Convicts in North Korea's notoriously brutal prison system got some rare good news on Tuesday: The government declared that some prisoners will be granted amnesty on August 1, the 70th anniversary of the country's independence from Japanese colonial rule.
It's unclear, however, how many and what kind of inmates will be released. The state Korean Central News Agency (KCNA) announced that the amnesty would include those "convicted of the crimes against the country and its people."
Details about North Korea's prison system are notoriously difficult to come by. Amnesty International estimated in 2011 that 200,000 people were being held in the country's political prisons.

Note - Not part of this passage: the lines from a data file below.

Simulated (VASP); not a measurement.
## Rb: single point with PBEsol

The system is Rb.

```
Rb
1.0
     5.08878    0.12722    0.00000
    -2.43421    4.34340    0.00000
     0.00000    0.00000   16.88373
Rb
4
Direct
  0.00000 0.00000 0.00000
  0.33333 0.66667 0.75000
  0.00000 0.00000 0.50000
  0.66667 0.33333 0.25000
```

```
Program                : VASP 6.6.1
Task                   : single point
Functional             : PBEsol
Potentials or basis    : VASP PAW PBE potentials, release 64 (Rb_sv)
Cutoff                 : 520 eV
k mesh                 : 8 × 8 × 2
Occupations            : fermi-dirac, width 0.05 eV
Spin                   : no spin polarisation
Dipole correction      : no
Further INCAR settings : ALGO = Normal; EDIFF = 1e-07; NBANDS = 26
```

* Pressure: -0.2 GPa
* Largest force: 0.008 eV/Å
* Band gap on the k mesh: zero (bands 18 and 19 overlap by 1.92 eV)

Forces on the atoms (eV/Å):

Those who have spent time in the Hermit Kingdom's massive prison system have testified about punishing forced labor, sexual abuse, and public executions. A 2013 Amnesty International report on North Korea's largest political prison, Kwanliso 16, described prisoners being forced to dig their own graves before being executed with a hammer.
The UN reported in 2013 that the number of political prisoners in North Korea may have dipped down to the 80,000-120,000 range as the "inmate population was eliminated through deliberate starvation, forced labor, executions, torture, rape and the denial of reproductive rights enforced through punishment, forced abortion and infanticide."
Hundreds of thousands have died in North Korean prison labor camps over the last five decades, according to UN estimates. The criminal justice system does little to distinguish between ordinary lawbreakers and political prisoners, though there are "reeducation camps" that are separate from the gulags. Detainees at the "reeducation camps" can also be subjected to forced labor and torture, but, unlike most concentration camp prisoners, they can be released after memorizing speeches by Kim Il-sung and Kim Jong-il and undergoing other forms ideological indoctrination.
"The vast majority of inmates are victims of arbitrary detention," the 2013 UN report said.
The North Korean government promised on Tuesday that released prisoners will be reintegrated into society. "Our Cabinet and related organizations will come up with practical measures to help prisoners to return to ordinary life when they are released," KCNA reported.
This is not the first time North Korea granted a large-scale pardon. Ten years ago, North Korea marked the 60th anniversary of its liberation from Japan by granting some prisoners amnesty. In 2012, more prisoners were released to commemorate Kim Jong-il's birthday.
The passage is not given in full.